Posted

Global arms manufacturers’ revenues reach record levels

In 2024, revenues from arms sales and military services of the world’s 100 largest arms manufacturers grew by 5.9% to reach an unprecedented $679 billion. This is according to the latest data from the Stockholm International Peace Research Institute (SIPRI), published on December 1. This record figure, which is 26% higher than in 2015, is the result of escalating global conflicts, growing geopolitical tensions, and an unprecedented increase in military budgets around the world.

The main drivers of this record growth were the ongoing wars in Ukraine and the Middle East, particularly in the Gaza Strip. According to SIPRI, demand for weapons rose sharply due to these conflicts, as well as perceptions of threats from Russia in Europe and regional tensions in Asia and the Middle East. “Last year’s global arms sales revenues reached the highest level ever recorded by SIPRI, as manufacturers took advantage of high demand,” said SIPRI researcher Lorenzo Scarzato from the Military Expenditure and Arms Production program.

Many companies are expanding production capacity, building new factories, and making acquisitions to meet growing demand. However, according to experts, they face challenges: delays in deliveries, rising costs, and shortages of critical minerals such as titanium and rare earth elements. In particular, European firms such as Thales and Rheinmetall are warning of potential supply chain cost increases due to Chinese export restrictions.
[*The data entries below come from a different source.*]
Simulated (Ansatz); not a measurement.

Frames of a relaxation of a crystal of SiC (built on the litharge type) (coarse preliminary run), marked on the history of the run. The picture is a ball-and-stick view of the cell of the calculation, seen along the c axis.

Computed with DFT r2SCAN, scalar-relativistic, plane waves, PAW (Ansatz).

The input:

Most of the growth came from companies in Europe and the US. American firms, which account for 39 of the top 100, increased their revenues by 3.8% to $334 billion — almost half of the total. Thirty of them, including industry leaders Lockheed Martin, Northrop Grumman, and General Dynamics, showed positive growth. Despite the growth, SIPRI highlights systemic problems in the US defense industry: delays and budget overruns in major projects such as the F-35 fighter jet.

In Europe (excluding Russia), there are 26 companies in the ranking, and 23 of them increased their revenues by 13% to $151 billion. This is directly related to the war in Ukraine and the threat from Russia. The record holder in terms of percentage growth is the Czech Czechoslovak Group, whose revenues soared 193% to $3.6 billion thanks to an initiative to supply artillery shells to Kyiv. The Ukrainian state-owned corporation JSC Ukrainian Defense Industry also noted success: +41% to $3 billion.

In the Middle East, revenues grew, and nine companies from the region entered the top 100 for the first time, with a combined total of $31 billion. Three Israeli firms increased their revenues by 16% to $16.2 billion, despite international criticism of Israel’s actions in Gaza. “The growing backlash against Israel’s actions in Gaza seems to have had little effect on interest in Israeli weapons,” comments SIPRI researcher Zubayda Karim. Many countries continued to place orders.

Despite the boom, the industry faces risks. SIPRI warns of potential supply problems: dependence on Russia and China for key materials could lead to new crises. European companies investing in production expansion risk facing rising costs. At the same time, global military spending reached $2.7 trillion in 2024 — another record high — guaranteeing continued demand in 2025.